It is not completely effective - when the LCD is set to block all colors, there is some white-ish leakage as you say. A completely red shape on an LCD would still have some blue in it from the leakage. We perceive color and brightness relative to the other colors close by.
Flux shifts the color balance of the screen towards red at night. After your eyes get used to it, the colors look about right, but the LCD is in fact blocking a higher proportion of blue than normal.
What it does not do is change the brightness of the screen - this is usually done by changing the intensity of the backlight. It is bad for you to look at a screen that is either too bright or too dark for the room you are in, so this is best done with an actual light sensor.
Here is a thread about doing that, but neither of the programs in it work very well. If you fancy making an open source program to do this, you'll be my hero :-)

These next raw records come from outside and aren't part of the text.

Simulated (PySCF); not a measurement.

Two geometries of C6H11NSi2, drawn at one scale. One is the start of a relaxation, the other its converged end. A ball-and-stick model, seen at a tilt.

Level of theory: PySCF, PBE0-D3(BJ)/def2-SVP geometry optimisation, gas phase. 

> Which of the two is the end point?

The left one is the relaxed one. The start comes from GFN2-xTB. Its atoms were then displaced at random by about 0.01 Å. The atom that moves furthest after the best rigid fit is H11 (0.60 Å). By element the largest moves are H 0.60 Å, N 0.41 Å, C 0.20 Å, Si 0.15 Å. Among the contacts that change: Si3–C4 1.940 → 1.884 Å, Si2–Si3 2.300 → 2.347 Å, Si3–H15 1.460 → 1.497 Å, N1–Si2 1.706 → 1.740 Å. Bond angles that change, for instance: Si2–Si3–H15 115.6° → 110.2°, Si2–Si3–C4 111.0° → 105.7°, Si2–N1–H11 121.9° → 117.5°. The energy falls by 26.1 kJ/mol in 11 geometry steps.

When your monitor is displaying a white image, lots of white light is coming out. When your monitor is displaying a red image, lots of red light is coming out. F.lux makes white images tinged red. F.lux isn't about removing brightness in general.
Your clarification is confusing me even more, I don't understand what your confusion is at all.
When your monitor is displaying a red image, red light is coming out, but so is white light, because your monitor is not 100% light sealed. The backlight in your monitor is leaking through the edges of your LED screen.
So the question becomes, is that leaked white light enough to disrupt your sleep? No one's done any studies on this question, no one's looked into it, and so until they do, F.lux's effectiveness remains in question.
None of what you just said refutes any of the following: "When your monitor is displaying a white image, lots of white light is coming out. When your monitor is displaying a red image, lots of red light is coming out. F.lux makes white images tinged red. F.lux isn't about removing brightness in general."
Lets get some basics out of the way here, since you seem to be confused about either what "white", "blue", and "red" light is, or you seem to be confused about what f.lux actually does.
"red" light is light that consists largely or entirely of visible light with long wavelengths. "blue" light is light that consists largely or entirely of visible light with short wavelengths. "white light" is light that contains a good but not necessarily perfect mix of all visible wavelengths.
When you decrease the color temperature of an image, you are reducing the amount of short wavelength light, not eliminating it. LCD imperfection is frankly irrelevant as some short wavelength light is still coming through by design. If you removed all short wavelength light you would just be left with reds and blacks. That isn't what f.lux does, or claims to do.
> "So the question becomes, is that leaked white light enough to disrupt your sleep? No one's done any studies on this question"
Many studies have been done on the effects of different intensities of short wavelength light on sleep. This research isn't binary "blue light or zero blue light" For example, any of the studies which include an incandescent bulb cover this. Incandescent bulbs are black body radiators, they emit short wavelength light and long wavelength light, however the proportion of short to long wavelength light that they emit is much different from what florescent bulbs emit. (Specifically, light from incandescent bulbs is said to be "warmer").
By the way, one of polyfractal's links is to a study that used LCDs as the light source. Try reading before making an ass out of yourself.
Bring your laptop under your covers one night. Load up a completely black page. Can you still see (hint: probably)?
There is between almost none and a whole lot of white light that leaks out of monitors, regardless of what each pixel is set to let through.
Does that matter? None of these linked studies have examined that, to my knowledge.